Solution providers have documented consistent cases of poorly configured and maintained Amazon Web Services accounts that expose a wide variety of sensitive information, much of which is information in database backups located in AWS S3 storage service. A study conducted last year by researchers at vulnerability management vendor Rapid7 uncovered thousands of publicly visible files, including account credentials and sales records. Following the study, AWS Chief Information Security Officer Stephen Schmidt launched a security blog to communicate security best practices and provide information about proper configurations and system maintenance.

Organizations risk facing similar issues in competing cloud infrastructure services, including offerings from Google and Rackspace. It has given rise to providers that focus on security, including Firehost, a Dallas-based startup that provides secure infrastructure and managed hosting services.

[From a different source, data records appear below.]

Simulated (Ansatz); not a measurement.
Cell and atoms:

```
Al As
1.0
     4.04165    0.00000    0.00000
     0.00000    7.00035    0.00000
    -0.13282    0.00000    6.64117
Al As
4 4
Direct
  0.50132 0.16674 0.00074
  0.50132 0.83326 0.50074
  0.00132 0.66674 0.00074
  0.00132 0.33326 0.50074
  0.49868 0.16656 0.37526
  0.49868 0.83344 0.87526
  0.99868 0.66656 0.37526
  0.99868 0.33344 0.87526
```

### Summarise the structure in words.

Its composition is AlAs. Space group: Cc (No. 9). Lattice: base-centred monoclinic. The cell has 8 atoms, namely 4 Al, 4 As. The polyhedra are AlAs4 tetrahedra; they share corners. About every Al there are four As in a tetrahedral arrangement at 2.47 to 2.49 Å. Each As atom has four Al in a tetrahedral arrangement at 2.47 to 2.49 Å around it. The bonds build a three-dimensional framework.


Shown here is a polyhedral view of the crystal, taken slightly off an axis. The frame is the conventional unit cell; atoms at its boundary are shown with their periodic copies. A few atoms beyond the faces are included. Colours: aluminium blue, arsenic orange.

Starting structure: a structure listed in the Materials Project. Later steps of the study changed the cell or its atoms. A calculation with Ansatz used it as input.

Riancho deconstructed his attack at Black Hat, which began with exploiting a web application vulnerability hosted in an EC2 instance on the Amazon cloud. The step-by-step process involves mapping the meta-data server, modifying functions to exploit the flaw and using the Nimbostratus tool to dump all the information from the meta-data server.

The attack also relies on user-data boot scripts used to automate the installation and configuration of software on EC2 instances. Riancho uncovered a repository where the web application lived, the private and public keys to access the repository and downloaded the source code and identified different functions for configuring the source code.

The next stage of the attack was to pivot to more sensitive resources by exploiting Amazon's EC2 instance profiles, which automate the process of assigning user credentials with their roles and access rights. He used Nimbostratus to dump the credentials and found details from profiles that yielded clues into exploiting Amazon SQS used for storing messages between servers and gaining the ability to execute code.

Riancho then gained access to three server instances supporting the architecture and then controlled Amazon's Identity and Access Management service connected with the account to gain access to the underlying MySQL database. The attack gave him the ability to create a privileged user to access all the stored information.

"I found an important database that wasn't able to be accessed before and was rocking the cloud at that point," Riancho said. "My message is simply that developers are working on Amazon so security needs to be more knowledgeable about it too."